PacLII Home | Databases | WorldLII | Search | Feedback

Land Court of Tonga

You are here:  PacLII >> Databases >> Land Court of Tonga >> 2021 >> [2021] TOLC 3

Database Search | Name Search | Recent Decisions | Noteup | LawCite | Download | Help

Fatafehi v Afemeimo'unga [2021] TOLC 3; LA 4 of 2020 (19 February 2021)

IN THE LAND COURT OF TONGA

NUKU’ALOFA REGISTRY


LA 4 of 2020


BETWEEN : TALI-KI-HA’AMOA FATAFEHI

- Plaintiff

AND : 1. SIONE AFEMEIMO’UNGA

- First Defendant

2. MELE’ANA AFEMEIMO’UNGA

- Second Defendant

3. LORD LAVAKA

- Third Party

4. MINISTER OF LANDS

- Fourth Party

BEFORE HON. JUSTICE NIU AND ASSESSOR TOUMO’UA


Counsel : Mr S. Fonua for plaintiff.

Mr. V. Latu for first and second defendants.

Mr. S. Taione for third party.

Mr. S. Sisifa for fourth party.

Trial : 14 – 16 December 2020.

Submissions: by Mr. Fonua filed 25 January 2021.

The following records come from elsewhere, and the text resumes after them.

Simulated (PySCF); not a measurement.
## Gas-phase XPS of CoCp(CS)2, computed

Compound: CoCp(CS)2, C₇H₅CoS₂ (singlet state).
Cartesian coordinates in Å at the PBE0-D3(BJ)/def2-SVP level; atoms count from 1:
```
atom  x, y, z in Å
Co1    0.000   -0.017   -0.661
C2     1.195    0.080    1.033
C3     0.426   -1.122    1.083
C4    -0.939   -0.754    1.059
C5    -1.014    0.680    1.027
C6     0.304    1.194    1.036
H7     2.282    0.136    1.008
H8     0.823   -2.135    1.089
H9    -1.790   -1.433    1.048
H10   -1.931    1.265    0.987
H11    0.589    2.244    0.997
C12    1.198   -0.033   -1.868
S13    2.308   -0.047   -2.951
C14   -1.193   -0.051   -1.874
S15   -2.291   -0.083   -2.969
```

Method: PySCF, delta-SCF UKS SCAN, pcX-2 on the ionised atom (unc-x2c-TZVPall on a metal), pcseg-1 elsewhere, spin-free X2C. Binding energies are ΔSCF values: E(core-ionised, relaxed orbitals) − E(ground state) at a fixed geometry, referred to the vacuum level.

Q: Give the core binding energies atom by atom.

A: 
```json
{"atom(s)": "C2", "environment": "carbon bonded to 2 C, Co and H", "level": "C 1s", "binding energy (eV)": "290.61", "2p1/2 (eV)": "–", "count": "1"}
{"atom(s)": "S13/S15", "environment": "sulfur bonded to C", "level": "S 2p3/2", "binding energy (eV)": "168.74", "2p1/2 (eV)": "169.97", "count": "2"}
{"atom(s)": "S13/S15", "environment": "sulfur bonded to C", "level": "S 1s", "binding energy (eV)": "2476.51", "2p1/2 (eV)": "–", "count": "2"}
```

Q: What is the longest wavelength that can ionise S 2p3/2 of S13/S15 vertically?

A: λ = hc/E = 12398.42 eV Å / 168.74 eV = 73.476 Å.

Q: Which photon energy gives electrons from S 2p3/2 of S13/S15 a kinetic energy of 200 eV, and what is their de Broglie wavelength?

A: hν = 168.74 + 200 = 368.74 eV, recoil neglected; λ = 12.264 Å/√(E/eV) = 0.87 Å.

by Mr. Sisifa filed 26 January 2021.

by Mr. Taione filed 4 February 2021.

By Mr. Latu filed 8 February 2021.

Ruling : 19 February 2021

RULING

The claim

[1] The plaintiff claims that the defendants are unlawfully residing upon a town allotment at Pea, in the estate of Noble Lavaka, the third party, which the fourth party Minister of Lands has lawfully granted to him and which has been registered in his name by issue of a deed of grant to him, with the consent of the estate holder, Noble Lavaka.

The defence

[2] The defendants, who are husband and wife, say that they have been lawfully residing upon the allotment since 1992 and that the Minister has made the grant of the allotment to the plaintiff, in 2019, without having afforded to them any opportunity of being heard.

[3] They also say that there was and there is already situated on the allotment a dwelling house in which they were and are residing and that the allotment was therefore not available to be granted to the plaintiff.

[4] They also say that the representative of the estate holder, who had presented the plaintiff’s application for the allotment to the estate holder, had misrepresented to the estate holder that all the persons connected with the allotment had agreed that the allotment be granted to the plaintiff because the defendants, who were connected with and who were the ones residing upon the allotment, were not consulted and they had not so agreed.

The facts

[5] The relevant facts are not really in dispute. The following are what I have found have been proved by the evidence.

[6] Tuitu’u Folau (Tuitu’u), a man from Ha’apai, married Heilala, a woman of Pea, Tongatapu, and they lived on the piece of land in question in about the 1950’s and had 4 sons and 2 daughters.

[7] Evidence was given that a man named Sioeli Leone was living on this land and that he shifted to another piece of land and allowed Tuitu’u and Heilala to have this land.

[8] Tuitu’u and Heilala built a wooden house on the land and they lived there with their 6 children.

[9] Their eldest son, Tali, went to the US and worked and in 1992 he sent the money with which the wooden house was pulled down and a substantial concrete foundation and concrete block wall dwelling house and verandah was built in its place, with the help of the children in Tonga at the time.

[10] The house was then occupied by Tuitu’u and Heilala, their elder daughter, Fane, and her children, Tali (Jnr), Piukala and Kaufusi, and their 2 sons, Lisiate and Leone.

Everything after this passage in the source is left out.